We Converted 15 Real Images to WebP: Here's What Actually Got Smaller
Every WebP guide repeats the same line: "WebP images are about 25–34% smaller than JPEG." That figure comes from a Google study, and it is fine as far as it goes — but it is an average from one test set, and it never told us what our tool does to real files. So we stopped quoting it and ran our own test. We took 15 images we actually had on hand — photos, screenshots, and logos — pushed each one through the same WebP encoder our converter uses, and weighed every byte before and after.
The short version: the median file shrank by 63%, the whole set went from 6.1 MB to 1.5 MB, and one image got bigger. The averages you read elsewhere hide a lot, and the spread is the interesting part. Here is everything we measured.
Key Takeaways
- Across 15 real images at quality 80, the median saving was 63%; every photo and graphic in the set ended up smaller.
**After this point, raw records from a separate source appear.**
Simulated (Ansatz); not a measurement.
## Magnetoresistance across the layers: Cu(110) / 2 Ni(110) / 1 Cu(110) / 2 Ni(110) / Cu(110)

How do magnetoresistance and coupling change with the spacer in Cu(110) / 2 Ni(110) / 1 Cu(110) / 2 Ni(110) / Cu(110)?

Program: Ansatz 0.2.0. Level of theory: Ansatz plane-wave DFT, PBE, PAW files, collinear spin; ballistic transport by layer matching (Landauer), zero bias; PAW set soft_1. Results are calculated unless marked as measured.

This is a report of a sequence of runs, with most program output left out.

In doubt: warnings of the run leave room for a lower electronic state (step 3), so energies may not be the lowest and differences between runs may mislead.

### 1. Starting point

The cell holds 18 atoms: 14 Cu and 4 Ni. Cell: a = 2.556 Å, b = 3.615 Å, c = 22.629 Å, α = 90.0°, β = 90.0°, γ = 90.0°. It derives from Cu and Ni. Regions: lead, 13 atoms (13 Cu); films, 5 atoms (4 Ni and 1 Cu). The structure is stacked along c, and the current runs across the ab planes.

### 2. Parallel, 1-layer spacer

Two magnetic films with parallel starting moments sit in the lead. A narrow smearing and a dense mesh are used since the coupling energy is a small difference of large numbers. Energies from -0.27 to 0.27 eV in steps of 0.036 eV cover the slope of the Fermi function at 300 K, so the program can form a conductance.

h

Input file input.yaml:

- Plain photographs (already JPEG) dropped a median of 58%, but the range was wide: from 35% on a noisy server-room shot to 68% on a flat dashboard screenshot.
- The biggest wins were photos that had been saved as PNG — those shrank 92–94%. If you ship photos as PNG, this is your headline.
- Quality 80 is the sweet spot. Push the slider to 100 and WebP actually grew the file by 74% — real proof of the "re-encoding can backfire" warning.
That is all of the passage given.